For Stuttgard the violoncellists Zumpsteeg and Kaufmann deserve consideration.
Joh. Rudolph Zumpsteeg was the more important. He was born on January 10, 1760, at Sachsenflur, in the Odenwald, and died on January 27, 1802, at Stuttgard. The royal Kapellmeister Poli (at Wurtemburg) was his teacher. Under his direction Zumpsteeg became not only an excellent performer, but also a creditable composer of music. He received a learned education at the Karlschule, where he entered into friendly relations with Schiller, and set to music many of his poems. He made himself particularly known through ballad compositions, which were first attempted by him.
After he had quitted the Karlschule, Zumpsteeg devoted himself entirely and actively to art. Up to the year 1792 he was simply member of the Stuttgard Court band, of which he became the head after the decease of his master, Poli. Zumpsteeg played the violoncello with “deep feeling, rare precision, and decisive power,” as Gerber remarks. He wrote for it a Concerto, Sonatas, a Duet, and a Trio.
Johann Kaufmann, born in 1760, was likewise a pupil at the Karlschule, whence also came—
Ernst Häusler, born in 1761, in Stuttgard. He led a somewhat variable life. In the year 1788 he went on an artistic tour, during which he played especially in Vienna and Berlin. Soon after he took an engagement in the band of the Prince of Donaueschingen. But in 1791 he relinquished this position in order to obey a summons to Zurich. Thence, six years later, he returned to his native town, and in 1801 went to Augsburg, and, in 1802, to Vienna, to hold concerts. Finally he assumed the office of choir director at the Evangelical Church at Augsburg, in which place he died on February 28, 1837.
The Electoral Kapelle at Mannheim possessed in Carl Lochner, born about 1760, died 1795, as well as in Peter Ritter, remarkable cellists. Ritter, born at Mannheim in 1760, must have had higher claims to distinction on account of his musical education than Lochner, for he was promoted to the direction of the opera at the theatre of his birthplace. With the exception of a journey to Berlin, undertaken in the year 1785, where he played before the Court, he seems to have pursued uninterruptedly his official duties.
To the Mannheim orchestra belonged the violoncellists, Johann Fürst, Ludwig Simon, and Anton Schwarz, already mentioned.

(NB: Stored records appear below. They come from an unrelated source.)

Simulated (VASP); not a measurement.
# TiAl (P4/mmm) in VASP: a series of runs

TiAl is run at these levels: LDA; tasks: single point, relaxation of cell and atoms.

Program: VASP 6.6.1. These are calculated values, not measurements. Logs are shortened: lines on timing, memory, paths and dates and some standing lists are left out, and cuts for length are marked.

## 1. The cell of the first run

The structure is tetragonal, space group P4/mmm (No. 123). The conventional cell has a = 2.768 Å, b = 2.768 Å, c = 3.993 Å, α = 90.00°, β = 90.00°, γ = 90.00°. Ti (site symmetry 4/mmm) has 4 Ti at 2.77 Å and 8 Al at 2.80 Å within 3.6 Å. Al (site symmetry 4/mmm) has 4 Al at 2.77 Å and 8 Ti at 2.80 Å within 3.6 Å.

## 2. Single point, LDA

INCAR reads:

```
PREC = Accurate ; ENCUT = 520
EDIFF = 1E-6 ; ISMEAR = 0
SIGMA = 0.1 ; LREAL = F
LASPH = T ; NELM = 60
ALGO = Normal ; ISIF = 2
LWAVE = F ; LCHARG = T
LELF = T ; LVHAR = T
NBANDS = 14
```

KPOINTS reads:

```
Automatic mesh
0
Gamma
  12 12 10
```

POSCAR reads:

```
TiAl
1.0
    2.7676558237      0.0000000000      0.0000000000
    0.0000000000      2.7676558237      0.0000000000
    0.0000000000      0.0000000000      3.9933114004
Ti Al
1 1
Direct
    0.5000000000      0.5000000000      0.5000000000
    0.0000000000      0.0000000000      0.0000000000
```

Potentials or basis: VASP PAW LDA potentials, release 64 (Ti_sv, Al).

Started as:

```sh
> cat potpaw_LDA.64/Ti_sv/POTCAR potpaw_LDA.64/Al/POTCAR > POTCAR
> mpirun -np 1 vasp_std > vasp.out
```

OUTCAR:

As an offspring of Mannheim, Franz Danzi must also be mentioned, the son of the first violoncellist in the orchestra there, Innocenz Danzi. His father gave him instruction on the cello, and Abt Vogler in composition. He soon made such rapid progress in playing that already, in 1778, he was received into the Electoral Kapelle, which, as is known, was transferred to Munich about this time in consequence of the union of Bavaria with the Palatinate. He immediately began his work as a composer for the opera. Meantime, in the year 1790, he was united in matrimony to the exquisite singer, Margaretha Marchand, daughter of the Opera Director in Munich. The following year the young couple went to Leipsic and Prague, where Danzi conducted the opera of Guardassoni’s Italian Opera Company, while his wife took part as a singer. In 1794-1795 he travelled with his wife in Italy, and in 1797 they both returned to Munich on account of the failing condition of the latter’s health. Danzi was immediately appointed Vice-Kapellmeister, and displayed most praiseworthy activity. He was, however, so overcome by the death, in 1799, of the partner of his life, that for many years he seemed unable to perform the duties of his vocation, and as it was repugnant to his feelings to take up work again in the place where his family happiness had been wrecked, he obeyed a summons to Stuttgard as Court Kapellmeister. He there remained a year, at the end of which he assumed the direction of the opera at Carlsruhe. Danzi was born May 15, 1763, and died April 13, 1826.
In the chapel at Mainz, in the year 1783 to 1784, there were the clever cellist and lutist, Joh. Christian Gottlieb Schindler, the brothers Joseph and Andreas Schwachhofer, and at the Court of Treves was also at that time Carl Caspar Eder, born 1751 in Bavaria, who made himself known as a cello player in several tours.
To the Electoral Kapelle at Bonn belonged Joseph Reicha and Maximilian Willman.